CLO: Yeah. I mean DOD will tell us a lot actually. All these tests, we learn from them all the time.

RH: Let me stop you right there. Is there something that you did learn that you didn’t know about your technology?
CLO: Not at the DOD test because this is the initial…What I do learn from this is how incredibly jaded the testing community is. Now it’s a fun story but they make the calls before they make the tests as a courtesy–“we’re going to blow up your cell.” And the engineer that took the call said “thank you for notifying us but I don’t think it will blow up.”

So we learned from that of course the experience prior, which is nice because it rhymes a little bit with our experience and that means we are addressing a real problem. And since we are now able to get to people who carry the data forward our hope is only that we get critical mass so that data carries forward into the markets.

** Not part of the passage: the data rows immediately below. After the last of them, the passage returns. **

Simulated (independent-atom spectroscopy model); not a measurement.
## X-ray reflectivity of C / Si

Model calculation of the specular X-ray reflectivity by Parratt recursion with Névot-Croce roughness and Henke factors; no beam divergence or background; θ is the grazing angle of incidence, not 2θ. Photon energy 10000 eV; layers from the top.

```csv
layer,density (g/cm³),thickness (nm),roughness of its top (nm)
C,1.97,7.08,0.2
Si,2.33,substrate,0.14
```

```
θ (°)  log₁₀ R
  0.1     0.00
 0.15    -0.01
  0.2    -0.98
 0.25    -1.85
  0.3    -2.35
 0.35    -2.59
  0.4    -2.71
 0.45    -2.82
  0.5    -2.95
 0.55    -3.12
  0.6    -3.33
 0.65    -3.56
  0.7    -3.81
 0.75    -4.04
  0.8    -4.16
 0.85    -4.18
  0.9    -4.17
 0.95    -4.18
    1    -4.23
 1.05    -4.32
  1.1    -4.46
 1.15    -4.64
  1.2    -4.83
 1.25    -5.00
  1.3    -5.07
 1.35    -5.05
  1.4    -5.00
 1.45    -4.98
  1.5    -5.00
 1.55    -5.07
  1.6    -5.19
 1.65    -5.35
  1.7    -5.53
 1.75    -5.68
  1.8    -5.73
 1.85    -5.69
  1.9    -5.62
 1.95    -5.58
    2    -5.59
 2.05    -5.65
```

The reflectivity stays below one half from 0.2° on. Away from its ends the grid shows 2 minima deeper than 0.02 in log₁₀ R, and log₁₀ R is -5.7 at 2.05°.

RH: And you knew when you started this company in 2012 that you had a fireproof, non-flammable battery, right?
CLO: I didn’t know exactly how you would put it together, it takes time, but I was very committed to this tripod of safety, cost, and performance. And, as you know, nobody thought it was possible. And here it is and it is not just me. It’s of course all the team members and of course the partners. And now everybody who touches this technology will drive some insight to it. So we get a lot of credit for the technical innovation but ultimately maybe this is more of a business innovation that you put a safe place or a very collaborative ecosystem together where everybody is trying to get a better-performing, lower-cost solution on the table.

RH: So let’s go back to the timeline now. A month ago you were in China, in Shenzhen, announcing a battery partnership with the Shenzhen BAL Power Battery Company, introducing your super-cell battery platform into China. And you’re grinning very widely about that.
CLO: Yes. Because this is ultimately the biggest accolade you can get. We were able to get one of the top 10 lithium ion manufacturers in the world to A, acknowledge that this is a big deal and to pay money for it. So we are officially in a licensing deal with BAK, it stands for Battery King, as you know, some of your European colleagues have referred to me as the Battery Queen so of course the press had a lot of fun with that in China. [Laughs.]

RH: Battery King meets Battery Queen.
CLO: Yeah, exactly. [Laughs.] And then you know we had to kind of “yeah, yeah but it’s really a product.” But the wonderful thing with BAK is that they are already today the biggest supplier of jellyrolls in China. Very, very skilled. They have an unbelievable story of their own where they have been the underdog and they have come into multiple plays, they are on the approved list from the Chinese government and just a lot of credibility inside.

RH: And for people who haven’t heard the previous interview, can you explain the jellyroll technology?
CLO: Of course. So most of the lithium ion technology today, everything is made from a cathode separator and an anode who are basically cast together. You can think of cassette tapes, they are either just laid flat in a laminar structure or wound up in what is called a jellyroll. And that roll has…you have a lot of people who can manufacture it today and you can source that jellyroll, which is the cheapest way to put together a lithium ion battery, from multiple suppliers.

And you could basically allow lithium ion to be made locally with this Cadenza innovation where you just do final assembly. So that can be in Connecticut or Arkansas or anywhere, actually, where you are close to point of use. So that’s a major breakthrough.

And the fact that BAK was so skilled at making these cylindrical jellyrolls of course makes them less skeptical to this invention. And they themselves have had a remarkable run of going from a startup company into a major player. Their forecast…they are today No. 6 or 7 in the world. And by 2020 they are forecasted to be No. 4.

RH: Let’s go back to China for something else. The day after you announced your battery deal the company, Cadenza Innovation, was honored by the World Economic Forum as a 2018 Technology Pioneer.
CLO: In fact that’s true, Ray, and that was pretty fun. So only in China do you unveil a strategic relationship like this on a Sunday at 2 p.m, by the way, that was the signing ceremony, and the wire went live at 4 a.m. Sunday morning in the U.S., 4 p.m. in China, and on Monday we were recognized by the World Economic Forum in Tianjin, China.

RH: And it’s worth a mention that the same team that founded Cadenza in 2012 was honored by the World Economic Forum as a 2010 technology pioneer.
CLO: Yeah for a different technology. The four of us recognized last week. Actually we have been working together now for 20 years.

RH: What was that different technology?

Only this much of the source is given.